The US pop star Anastacia and the Austrian winner of the 2014 Eurovision Song Contest, drag queen Conchita Wurst, were the very first guests of the DW's new show, Night Grooves. It was recorded at Haus Schminke, a New Architecture villa in Löbau, Saxony.
The people behind the magic
The entire team got together in the villa's living room to discuss details before the first rehearsal. A crew of 50 people is responsible for cameras, lighting, sound, set design, make-up and props.
The two German hosts, actress and singer Kim Fisher and comedian Wigald Boning, welcomed the audience in the Haus Schminke's living room – a very private and intimate setting.
The house band
The Berlin band Ruffcats, which calls itself the Germany's finest accompanying band for soul, funk, hip-hop and reggae, is set to back up every episode of the Night Grooves show since the guests never bring their own bands.
A matter of style
Wearing a garish ski jacket, Wigald Boning welcomed Anastacia to the private "Night Grooves" concert. The US star, who also works as a fashion designer, gave the amused German comedian some much-needed style advice.
The world premiere
Definately a highlight: Conchita Wurst and Anastacia singing a duet, Anastacia's 2000 hit song "I’m Outta Love" in a special, acoustic version.
A selfie with Anastacia
After the show, Anastacia spent time taking pictures with her fans and signing autographs. Some guests drove hundreds of kilometers to attend the exclusive DW concert. Indeed, it was a rare opportunity to get so close to such a megastar!
A down-to-earth icon
After the show and the autograph-and-selfie session in the Haus Schminke, Anastacia made herself available for interviews made up of questions posted by fans via DW social media accounts.
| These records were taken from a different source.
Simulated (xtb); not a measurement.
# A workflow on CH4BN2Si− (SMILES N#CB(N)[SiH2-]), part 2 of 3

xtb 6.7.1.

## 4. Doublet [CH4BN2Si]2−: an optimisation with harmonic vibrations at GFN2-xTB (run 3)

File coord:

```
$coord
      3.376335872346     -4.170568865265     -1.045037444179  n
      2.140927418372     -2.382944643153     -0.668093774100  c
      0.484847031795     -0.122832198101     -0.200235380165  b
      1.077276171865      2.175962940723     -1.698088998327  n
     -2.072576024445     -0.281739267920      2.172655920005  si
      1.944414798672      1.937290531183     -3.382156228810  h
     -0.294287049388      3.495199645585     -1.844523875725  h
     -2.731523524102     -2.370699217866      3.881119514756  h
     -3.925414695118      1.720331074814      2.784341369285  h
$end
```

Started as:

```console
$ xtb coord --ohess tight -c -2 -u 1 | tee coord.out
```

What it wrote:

Questions for the living legend
"How do you prepare for a concert?" was just one of the many questions Conchita's fans ask on DW's Twitter and Facebook. The Austrian singer rehearsed the questions before recording them.
A selfie with the band
The last photo with the band before leaving the unique German venue. Anastacia had to set out again for her next concert right after recording the talk show — but she loved the Ruffcats, the "Night Grooves" house band.
DW launched a new talk-music show on November 3: Night Grooves. It starts off with a world premiere involving American pop singer Anastacia and Austrian drag queen singer Conchita.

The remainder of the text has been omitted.